As US equities fell out of bed in the morning session while Spain vacillated over when to ask for a bailout, investors switched into government debt.
Spain's Prime Minister, Mariano Rajoy, said his government wants to see what the aid conditions are exactly before it commits itself to asking for a bailout from the EU.
Rajoy met earlier in the day with French counterpart Francois Hollande to talk about the debt crisis. Both leaders met several months ago in Rome in a four-way meeting with Italian prime minister Mario Monti and German chancellor Angela Merkel. On that occasion they debated over austerity, growth, and European Central Bank (ECB) intervention. Merkel lost France as a big ally in her call for more austerity with former president Nicolas Sarkozy.
After Thursday's meeting, both men called for the ECB to take action to lower borrowing costs in the Eurozone.
Attention will now switch to Jackson Hole, Wyoming and tomorrow's keynote speech at the central bankers' economic symposium from Fed Chairman Ben Bernanke.
"The market has been subject to a negative bias before tomorrow's main event, where Ben Bernanke is expected to clarify the Federal Reserve's position on expanding its balance sheet. Friday morning's speech in Wyoming will dictate inflationary anticipations, with Mr Bernanke likely to expand and detail monetary policy more so than in its current form," opined David White, a trader at spread betting firm SpreadEx.

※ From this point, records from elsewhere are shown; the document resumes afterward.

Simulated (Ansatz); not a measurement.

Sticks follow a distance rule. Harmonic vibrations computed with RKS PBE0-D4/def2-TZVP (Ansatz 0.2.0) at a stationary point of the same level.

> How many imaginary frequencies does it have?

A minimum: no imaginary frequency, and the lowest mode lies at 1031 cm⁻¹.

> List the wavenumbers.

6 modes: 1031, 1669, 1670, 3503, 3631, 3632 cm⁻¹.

"Recent US data points haven't been particularly supportive of a new bond-buying programme, as the labour market remains relatively stable against a backdrop of improved consumer spending. Mr Bernanke has pledged consistently that action will be taken only if the condition of the economy can be seen to worsen from its current state. So, it wouldn't be unreasonable for investors to prepare for a chairman that does what he said he would do," White suggested.
In economic news today, initial jobless claims were unchanged at 374,000 last week, according to the Labor Department, after claims for the week before were revised up by 2,000. Meanwhile, US consumer spending rose by 0.4% month-on-month in July, the biggest rise since February, according to the Commerce Department.
The US Treasury's auction of $29bn worth of seven-year debt saw a high level of enthusiasm from direct bidders, who snaffled up 17.9% of the bonds on offer, the highest proportion in a debt auction in the US since February.
US treasury prices headed higher, except at the short end of the market, as investors sought shelter from volatile equity markets. The yield on the benchmark 10-year Treasury fell to 1.61% from around 1.65% towards the close of trading yesterday.
The decline in the yield on the German counterpart was even more striking, with the 10-year Bund's yield sliding 6/100 of a percentage point to 1.32%. Meanwhile, in the UK, the yield on the 10-year gilt tumbled to 1.45% from around 1.50% the day before.